Hello New Naratif readers! It’s another week and there’s a lot to get through as ever.
There’s never a dull moment in this part of the world it seems, whether it’s President Duterte lambasting God, or the ‘Con Queen of Hollywood’ pulling off an elaborate scam in Indonesia.
Here’s all the news you need to look out for in the coming week…
We start this week with Cambodia and I’m delighted to welcome Andrew Nachemson as our newest contributor to Akan Datang, who has this dispatch from the region:
With two weeks to go it’s hard to get away from Cambodia’s election. Whether it’s parades in the streets or news articles flooding Twitter, it seems Hun Sen’s sham election has still captured domestic and international attention—even without a viable competitor. I wrote this piece on Hun Sen and the elections for New Naratif back in May.
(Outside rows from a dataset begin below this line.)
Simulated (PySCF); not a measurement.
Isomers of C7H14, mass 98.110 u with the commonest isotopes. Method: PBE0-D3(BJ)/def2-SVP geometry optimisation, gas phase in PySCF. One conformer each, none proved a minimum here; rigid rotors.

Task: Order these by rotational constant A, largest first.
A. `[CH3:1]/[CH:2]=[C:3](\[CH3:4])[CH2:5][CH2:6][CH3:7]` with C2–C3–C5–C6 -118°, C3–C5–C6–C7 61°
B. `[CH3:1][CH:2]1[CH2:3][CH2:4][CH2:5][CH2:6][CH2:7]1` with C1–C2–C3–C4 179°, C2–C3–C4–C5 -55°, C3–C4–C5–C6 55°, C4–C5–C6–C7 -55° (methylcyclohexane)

Having wrapped up its fact-finding mission, the European Union is now deliberating whether or not Cambodia still qualifies for its preferential trade agreement under the Everything But Arms deal. Given the ongoing oppressive government crackdown, I find it hard to believe Cambodia still meets the necessary human rights requirements, but the EU will have to decide whether or not to take a step that could cripple Cambodia’s economy.
Back in Cambodia’s notoriously corrupt and politically biased courts, the widely criticised trial of Australian blogger and documentary filmmaker James Ricketon continues on Monday. The 69-year-old was arrested a year ago while flying a drone over an opposition political rally and was charged with espionage. If sentenced, the he could face a further nine years in the dangerously overcrowded Prey Sar Prison, where he has already complained of numerous health issues.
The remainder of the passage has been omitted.